Human-in-the-Loop Entity Mining from Noisy Web Data

Professor Eduard Dragut, Temple University

1-2 pm, Tuesday, 6 April 2021
online via WebEx


Recognizing entities that follow or closely resemble a regular expression (regex) pattern is an important task in information extraction. Due to a vast diversity of web documents and ways in which they are generated, even seemingly straightforward tasks such as identifying mentions of date in a document becomes very challenging. It is reasonable to claim that it is impossible to create a regex that is capable of identifying such entities from web documents with perfect precision and recall. Rather than abandoning regex as a go-to approach for entity detection, we present methods to combine the expressive power of regexes, the ability of deep learning to learn from large data, and the human-in-the-loop approach into a new integrated framework for entity identification from web data. The framework starts by creating or collecting the existing regexes for a particular type of entity. Those regexes are then used over a large document corpus to collect weak labels for the entity mentions and a neural network is trained to predict those regex-generated weak labels. Finally, a human expert is asked to label a set of documents and the neural network is fine-tuned on those documents.

While human effort is critical to build an entity recognition model, surprisingly little is known about how to best invest that effort given a limited time budget. Should a human’s effort be spent on writing a regex recognizing an entity or on manually label entity mentions in a document corpus? When a user is allowed to choose between regex construction and manual labeling, we discover that (1) if the time budget is low, spending all time for regex construction is often advantageous, (2) if the time budget is high, spending all time for manual labeling seems to be superior, and (3) between those two extremes, writing regexes followed by manual labeling is typically the best approach. I will also give an overview of the ongoing and future projects.

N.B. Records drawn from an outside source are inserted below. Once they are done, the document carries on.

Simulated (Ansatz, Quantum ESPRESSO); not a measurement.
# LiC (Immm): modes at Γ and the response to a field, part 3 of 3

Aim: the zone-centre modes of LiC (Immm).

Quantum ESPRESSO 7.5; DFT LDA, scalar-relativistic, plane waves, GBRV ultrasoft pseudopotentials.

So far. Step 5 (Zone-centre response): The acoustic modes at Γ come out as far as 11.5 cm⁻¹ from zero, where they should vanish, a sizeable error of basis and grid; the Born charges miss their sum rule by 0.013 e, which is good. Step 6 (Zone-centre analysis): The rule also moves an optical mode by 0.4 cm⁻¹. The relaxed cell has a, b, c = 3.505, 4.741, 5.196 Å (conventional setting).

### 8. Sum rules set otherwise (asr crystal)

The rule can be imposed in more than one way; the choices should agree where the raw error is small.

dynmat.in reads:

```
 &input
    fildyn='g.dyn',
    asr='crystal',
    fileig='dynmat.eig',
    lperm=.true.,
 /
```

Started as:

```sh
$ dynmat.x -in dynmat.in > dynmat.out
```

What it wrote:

Eduard Dragut is an Associate Professor in the Computer and Information Sciences Department at Temple University. He received his Ph.D. degree in Computer Science from the University of Illinois at Chicago. He previously was a Postdoctoral Research Associate at Purdue University, Discovery Park, Cyber Center. His main area of research is Web data management, e.g., retrieval, extraction, representation, cleaning, analysis, and integration. He is actively pursuing projects in  Data Cleaning, Social  Media Mining (e.g., user behavior and fake news), the Future of Work, and Cyber-Infrastructure for Scientific Research. He is co-author of a book on Deep Web data integration, Deep Web Query Interface Understanding, and Integration.